Back in December, I posted a query to readers, asking when and how it is appropriate to criticize the writings of others on their blogs. I should note I was thinking of literary blogs when I wrote this, though some of my readers considered the broader field of any type of blog that involves significant writing. I received several answers in response, and some more on my cross-posting to Facebook. I’ve thought over the answers I received, and read some other people’s blogs on the same and related subjects.
The most important point most readers made was that blogs may be read by the public, but they are not public spaces. We have traditionally published works, which are definitely public. We have diaries that are private so long as they are not published by their authors, and immune from criticism. And then we have blogs, which are privately owned but are designed to be read by the public. In effect, the consensus was that the blog remains the author’s, and that it is not acceptable to criticize the blog’s content anymore than it would be to criticize the author. Praise, on the other hand, is always acceptable. We have “like” buttons, but not “dislike” buttons.
The comparison suggests when criticism would be appropriate: when the critic and author know each other well enough, and the author invites criticism. Moreover, just as one is not expected to insult someone to their face, criticism that is not constructive is ill-mannered. And that pretty much was the consensus of my readers. Moreover, most readers agreed that criticism should be leavened with praise for the positive aspects of the writing (with the proviso that if you can’t say anything positive, don’t say anything at all).
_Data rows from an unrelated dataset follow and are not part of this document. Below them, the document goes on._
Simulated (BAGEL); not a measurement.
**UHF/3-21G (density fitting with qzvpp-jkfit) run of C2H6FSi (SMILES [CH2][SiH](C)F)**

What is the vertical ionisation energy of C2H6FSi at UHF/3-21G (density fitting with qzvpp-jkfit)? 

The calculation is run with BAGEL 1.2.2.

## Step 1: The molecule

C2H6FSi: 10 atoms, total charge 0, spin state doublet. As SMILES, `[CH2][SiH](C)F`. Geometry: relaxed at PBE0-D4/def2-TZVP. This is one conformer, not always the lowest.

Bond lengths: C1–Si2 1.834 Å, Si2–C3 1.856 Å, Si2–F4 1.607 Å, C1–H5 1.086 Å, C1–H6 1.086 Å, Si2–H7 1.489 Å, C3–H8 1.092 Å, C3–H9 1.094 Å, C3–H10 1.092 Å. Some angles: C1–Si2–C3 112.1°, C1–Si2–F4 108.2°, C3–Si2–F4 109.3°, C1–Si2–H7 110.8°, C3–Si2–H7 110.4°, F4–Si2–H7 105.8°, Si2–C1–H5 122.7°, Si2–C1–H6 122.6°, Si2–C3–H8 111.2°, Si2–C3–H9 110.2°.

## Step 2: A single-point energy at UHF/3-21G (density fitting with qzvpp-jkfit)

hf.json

With those as the standard norms, we can set limits on the value of blogging and criticism. If you are looking for people to read your ideas and writing, to enjoy them, and to respond positively to them, blogging is a good idea. If you are looking to hone your writing skills and need searching criticism, blogging is only somewhat useful. A blog gives you a place to practice, with an audience. You should also be searching for fellow writers for mutual criticism, or an editor for high-caliber criticism.
There are at least two likely exceptions to these norms. Political blogs by their nature end up attracting opposing views. And blogs with high visibility and thousands of viewers have generally ceased to be individual amateur productions, and become more professional and commercial. So they should expect and be able to handle adverse criticism. Whether they do or not is another story, one I have not investigated in any depth so far.
Acknowledgements: My thanks to Elizabeth Blackbourne, danapeleg1, Catana, pam2626, crimsonprose, Richard Gassan, Helen Morey, Carole Scimemi, and Mark Martin for their feedback to the original post. (Hyperlinks to those with WordPress blogs supplied.) Any interpretation, misrepresentation, or simple distortion of their posts is my own responsibility.